Virginia, long at the forefront of public-private partnership (P3) legislation, has enacted new measures to protect the public from high-risk projects. On March 6, 2015, the Virginia General Assembly enacted House Bill 1886 (HB 1886), which requires a front-end assessment of project risk and a public interest finding for P3 projects.
The Virginia Public-Private Transportation Act of 1995 (PPTA) provides for the construction and operation of public transportation facilities via contracts with private entities. The purpose of the PPTA is “to encourage investment in the Commonwealth” with “the greatest possible flexibility in contracting with each other for the provision of [such] public services.” A private entity that seeks authorization to develop or operate a transportation facility must obtain approval of the responsible public entity. The responsible public entity may approve such a project if it determines that the project serves the “public purpose” of the PPTA.

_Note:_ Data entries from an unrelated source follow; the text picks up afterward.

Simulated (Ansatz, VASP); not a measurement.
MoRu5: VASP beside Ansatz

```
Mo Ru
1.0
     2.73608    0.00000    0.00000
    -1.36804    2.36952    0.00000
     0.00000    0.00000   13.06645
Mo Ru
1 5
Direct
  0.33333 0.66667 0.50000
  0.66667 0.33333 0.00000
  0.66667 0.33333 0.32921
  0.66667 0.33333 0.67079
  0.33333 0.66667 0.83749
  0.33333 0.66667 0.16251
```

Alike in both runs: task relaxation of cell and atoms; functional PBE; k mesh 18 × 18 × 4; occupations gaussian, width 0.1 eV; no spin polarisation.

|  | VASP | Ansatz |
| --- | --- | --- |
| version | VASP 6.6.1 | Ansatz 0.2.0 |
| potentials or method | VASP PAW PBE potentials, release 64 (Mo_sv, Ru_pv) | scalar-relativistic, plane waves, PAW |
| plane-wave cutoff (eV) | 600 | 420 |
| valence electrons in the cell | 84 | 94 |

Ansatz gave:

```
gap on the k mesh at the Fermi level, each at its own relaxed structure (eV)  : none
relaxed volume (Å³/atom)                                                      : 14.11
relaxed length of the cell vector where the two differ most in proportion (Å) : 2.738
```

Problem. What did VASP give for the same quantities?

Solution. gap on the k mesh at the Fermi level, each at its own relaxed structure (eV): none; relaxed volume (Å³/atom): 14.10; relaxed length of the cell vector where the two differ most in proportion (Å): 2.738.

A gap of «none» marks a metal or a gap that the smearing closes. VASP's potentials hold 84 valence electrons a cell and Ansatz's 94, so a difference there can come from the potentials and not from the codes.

HB 1886 adds two key requirements to the PPTA. First, when submitting a request for approval to the public entity, the private entity must state “the risks, liabilities, and responsibilities to be transferred, assigned, or assumed by the private entity for the development and/or operation of the transportation facility, including revenue risk and operations and maintenance.”
Second, before initiating any procurement, the chief executive officer of the responsible public entity must make a finding of public interest. HB 1886 establishes the Transportation Public-Private Partnership Advisory Committee, which is required to make the public interest finding for procurements initiated by the Department of Transportation or the Department of Rail and Public Transportation.
The public interest finding must include a statement of risks, liabilities, and responsibilities, including whether revenue risk will transfer to the private entity and how to mitigate such risks in the P3 agreement, and a description of the risks, liabilities, and responsibilities that the public entity will retain. In addition, the public interest finding must state (1) the expected benefits to the public entity; (2) whether the project delivery risk is low, medium, or high, and if high, how the public’s interest will be protected by transferring the risks or responsibilities to the private entity; and (3) if the public entity proposes competitive negotiation, why this is more beneficial than competitive sealed bidding. And, before entering a P3 contract, the public entity must certify that the risks, liabilities, and responsibilities have not materially changed since the public interest finding.
In accordance with the forgoing requirements, the amended PPTA incorporates a statement of risk into the definition of “public purpose.” Previously, a facility served the “public purpose” if, among other things, there is a public need and the plans are reasonable and efficient. Now, a project serves a public purpose if, in addition to the forgoing, “[t]he risks, liabilities, and responsibilities transferred, assigned, or assumed by the private entity provide sufficient benefits to the public to not proceed with the development and/or operation of the transportation facility through other means of procurement available to the responsible public entity.”
As enacted, HB 1886 may place a heavy burden on contractors seeking work in the Commonwealth. The bill therefore has the potential to stifle private investment and make Virginia less competitive with the 33 other states that have now enacted P3 legislation. We will continue to monitor the impact of this legislation.